10 lessons learned from the past 20 years

10 lessons learned from the past 20 years

Over the last two decades, we’ve grown, shrunk, failed, and won on many occasions. Maturing as a business was especially hard. In the early days, because of our industry and geographic location, there were very few examples to model ourselves upon. But here we are. We’ve made it through some interesting times, and can now look back at some of the bigger lessons learned:

1) Choose a rising market over a mature one

We started our career in business with what we knew: Printing. This was the boom of desktop publishing with Apple-based page layout programs, and the beginning of Photoshop, Illustrator and QuarkXpress. On the downside, big box office stores were cutting in on the trade and a million home-based designers were also putting downward pressure on pricing. In 1994 we looked beyond ProPrint Inc. and jumped on the New Media/Internet bandwagon, leveraging our publishing skills and background in visual design and design software accumulated at the printshop. Learning to sell, estimate and manage digital projects was something we had to figure out on our own during the industry boom, but this was a good move in retrospect, as the printing trade continued its steady decline and the Internet age exploded.

Lesson: Choose a growing industry over a shrinking one.

2) Track your time

Tracking your own time, and the time of your team, is a necessity for accurate billing, but also provides a wealth of information about how your most important resource (labour) is used. Any business would benefit from the information time tracking provides. For us, it showed how much time was going into (at the time) uncollected project management. Fixing this oversight opened up a whole new stream of profit.

Lesson: Time tracking may not be well liked by the team, but is worth it to understand where time is allocated, and where it is leaking.

3) HR at 30

We went too long without a dedicated Human Resource person, finally bringing one aboard a few years ago. At 30 employees, you should probably start considering it. HR is a big value add for the employees and a great time saver in hiring, onboarding, offboarding, evaluations, and staying up to date on labour law. Also, HR really helps with our benefits and insurance plan evaluations - most business owners know how time consuming this can be.

Lesson: When you reach 30 employees, hire an HR person.

4) Know when to do it yourself, and when to rent it

Programmers love to build new things, usually more than configuring existing things. As a result, over the years we’ve had multiple versions of a proprietary zu CMS running in the wild. At the time, it was an award winning application, and this was long before third party CMSs were actually available or worth using. We also programmed our own video players, mailing lists, online store systems, slide presentation apps, and on and on. Eventually, third party software reached a suitable maturity and the decision to stop producing these systems in-house was made. The result was faster development, more robust plugins and a dramatic increase in product sustainability - all benefits for our customers.

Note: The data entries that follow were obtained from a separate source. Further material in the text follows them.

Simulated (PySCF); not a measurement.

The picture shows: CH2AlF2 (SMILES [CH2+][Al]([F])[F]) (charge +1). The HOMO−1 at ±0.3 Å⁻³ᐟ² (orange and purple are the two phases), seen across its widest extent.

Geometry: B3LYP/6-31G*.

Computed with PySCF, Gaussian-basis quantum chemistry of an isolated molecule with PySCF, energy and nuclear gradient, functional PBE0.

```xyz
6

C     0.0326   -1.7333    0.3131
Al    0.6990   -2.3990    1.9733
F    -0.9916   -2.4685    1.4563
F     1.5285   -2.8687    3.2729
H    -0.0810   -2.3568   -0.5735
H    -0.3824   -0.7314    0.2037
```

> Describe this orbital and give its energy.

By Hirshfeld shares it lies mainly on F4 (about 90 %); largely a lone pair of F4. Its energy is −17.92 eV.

Lesson: Better client value and continued evolution is obtained by using strong third party systems as opposed to proprietary ones.

5) Assume ownership

A tip for business owners here: owning your operation’s property can be useful in business diversification, a future source of debt financing, and a source of capital gains if you move during a rising market. If you go overboard on renovations or commit to more space then you need, however, you will cement in high fixed costs. We’ve stick-handled through all these situations and are happy where we are now, owning the right amount of space, and able to make it uniquely zu’s. Besides the economic rewards and risks, there is also a brand strength element in owning your workplace, which is apparent to clients and team members; a feeling of “this is all ours” and “we’re here for the long haul” that start-ups and other office tower dwellers cannot take advantage of.

Lesson: Property may be an important leg in your overall business success.

6) Wear your brand

We are big into regularly giving out practical, tastefully branded, higher-end clothing to our team each year. This stuff gets worn and worn out. (Over twenty years, it would be fun to see the complete and somewhat MEC-oriented clothing catalogue we have distributed).

The zu brand is also used extensively and creatively in internal advertising for staff events and parties, as well as in outward facing materials, of course. For us, the brand is definitely more than a company name and that’s how we like it.

Lesson: Brand is another muscle you should work to make strong and to look good with.

7) Excessive discussion = time to leave

If you find that you are spending a lot of time talking about an employee, it’s time to let them go. Use the excessive talk-time factor as the signal to take action. Enough said. Resist the urge to create new rules for the whole company just to deal with one problem case. This person is improperly occupying the position of the ideal person (not currently with your company) who should have the job.

Lesson: People can rarely be reformed - they will be happier somewhere else. Create the opening to find the right person.

8) Twin engines for peace of mind

Small companies may find that key roles are occupied by a single individual: one designer, one programmer, one accounts person. This turns out to be rather risky to the company, as this individual can become a mini power centre achieving a destabilizing level of importance. Great disruptions to your company may occur if they are enticed away. Realizing their own importance can lead them to undermine management’s ability to run the company. You may find that you and your clients are held hostage by a single person’s schedule, opinions, control of information, and mood swings. In the happy case that they are total team players, it is still risky. The responsibility of being essential is a heavy burden on the individual and is liable to cause health and performance issues.

Lesson: Try to have at least two people in important roles, or contrive a way for positions to overlap, so that you can reduce the risk of someone leaving, becoming a disruptive force, or burning out.

9) Continual improvement

If you do anything twice, it should be done better and/or faster the second time. Every time you operate in this manner, you are building the basic competitive advantage that comes from repetition. So choosing what to do and then sticking with it will give you the opportunity to continuously improve. Collecting these improvements and managing the knowledge base so the improvements can be carried forward in the face of a predictably changing team is a great and worthy challenge that follows the ability to improve.

Lesson: Keep doing things better and find ways to make that information available tomorrow.

10) All business is the same business

IMHO, businesses of all industries share 90% of the same challenges and involve the same management skills. Whether it’s keeping client expectations in line with what you’re delivering, communicating your unique offering, getting the most out of your team, accounting, collecting, financing, contracting, arranging insurance - none of these are unique to one industry. So as managers, take an interest in any variety of business and see if there are insights for your organization there.

Lesson: Despite the fact that your niche industry did not exist 5 years ago, you have a lot to learn about running a business from any other well-oiled business out there. Always be learning and be coachable. Being the boss doesn’t make you the smartest.